Windows 7 / Getting Started

Rationalizing an Application Inventory

After you have finished organizing and analyzing your data, Microsoft recommends that you create an application portfolio for your organization. The application portfolio is a list of all the applications in your organization, including their specific details and compatibility status.

To create an application portfolio, perform the following steps:

  1. Collect your application inventory and compatibility data by using the ACT.
  2. Organize your data based on your organization's requirements and then analyze the information.
  3. Identify any applications that are missing from the inventory.
  4. Select specific versions of your inventoried applications to be included in your deployment.

Identifying the Missing Applications

You must identify any applications that were not located during the automated inventory collection process. These applications might be located on portable computers or high-security systems that cannot be accessed for inventory. In these situations, you must document the application manually.

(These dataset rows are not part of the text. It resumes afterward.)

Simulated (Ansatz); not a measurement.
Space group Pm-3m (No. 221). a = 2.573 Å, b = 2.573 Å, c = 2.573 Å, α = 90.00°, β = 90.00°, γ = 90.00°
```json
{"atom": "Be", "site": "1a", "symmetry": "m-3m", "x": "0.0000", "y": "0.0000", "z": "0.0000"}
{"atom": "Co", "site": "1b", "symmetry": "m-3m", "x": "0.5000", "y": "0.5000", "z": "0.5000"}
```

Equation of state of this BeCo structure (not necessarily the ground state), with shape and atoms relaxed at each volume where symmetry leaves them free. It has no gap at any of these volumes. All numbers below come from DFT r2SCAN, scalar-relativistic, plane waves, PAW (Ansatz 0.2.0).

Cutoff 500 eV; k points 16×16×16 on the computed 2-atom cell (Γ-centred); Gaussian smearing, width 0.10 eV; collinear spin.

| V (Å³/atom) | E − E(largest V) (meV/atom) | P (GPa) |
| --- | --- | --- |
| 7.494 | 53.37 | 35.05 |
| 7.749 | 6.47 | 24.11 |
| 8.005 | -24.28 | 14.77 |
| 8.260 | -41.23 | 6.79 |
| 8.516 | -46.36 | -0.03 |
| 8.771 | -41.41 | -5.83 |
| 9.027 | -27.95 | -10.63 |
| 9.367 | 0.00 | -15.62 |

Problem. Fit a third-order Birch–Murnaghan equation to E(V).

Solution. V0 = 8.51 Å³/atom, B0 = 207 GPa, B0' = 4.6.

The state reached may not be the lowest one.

To identify missing applications, perform the following steps:

  1. Distribute the application portfolio in your organization; specifically, distribute it to those who have knowledge of the required applications currently in use.
  2. Request that the group specified in step 1 review the portfolio for errors.
  3. Review the feedback provided from step 2 to analyze the errors in the existing portfolio.
  4. Make the appropriate changes to the portfolio based on the review.
  5. Publish the revised application portfolio and obtain stakeholder approval of the list and application compatibility status.

Selecting Specific Application Versions

To help reduce the long-term total cost of ownership (TCO), you must reduce the number of supported applications in your organization. For each supported application, you must allocate time, training, tools, and resources to plan, deploy, and support the application. Standardizing your list of supported applications can help to reduce the amount of effort required to support your deployed computer configurations.

If you determine that multiple applications are performing the same task in your organization, Microsoft recommends that you select a single application and include it in your standard portfolio, with an emphasis on the following criteria:

  • The application is part of a suite of applications. Applications that are part of a suite (for example, Microsoft Office Word 2007) are more difficult to eliminate from your portfolio because you typically must eliminate the entire suite.
  • The vendor supports the application on the new operating system. Identifying support options early can reduce your costs later.
  • The application adheres to the Designed for Windows logo program. Applications that display the current compatibility logo have met stringent guidelines for compatibility with the current version of Windows.
  • The application provides an .msi package for deployment. If the application provides an .msi package, you will spend less time preparing the application for deployment.
  • The application is AD DS-aware. You can manage AD DS-aware applications through Group Policy.
  • The application is the latest version available in your inventory. Deploying a later version helps ensure the long-term support of the application because of obsolescence policies.
  • The application provides multilingual support. Multilingual support within the application, when coupled with multilingual support in the operating system (such as the multilingual support in Windows 7), enables your organization to eliminate localized versions of the application.
  • The application provides a greater number of features. Applications that support a greater number of features are more likely to address the business needs of a larger number of your users.

To select the appropriate version of an application, perform the following steps:

  1. Identify the latest version of the application currently installed in your organization.
  2. Determine whether a later version of the application is currently available. If so, Microsoft recommends that you include the later version of the application in your analysis.
  3. Verify that you have vendor support for each version of the application.
  4. Identify the license availability and cost for each application and version.
  5. From all the versions available, select one version that is supported on all your client computers.
  6. Validate the selected version in your test environment, verifying that it is compatible with your new operating system, Windows update, or Internet Explorer version.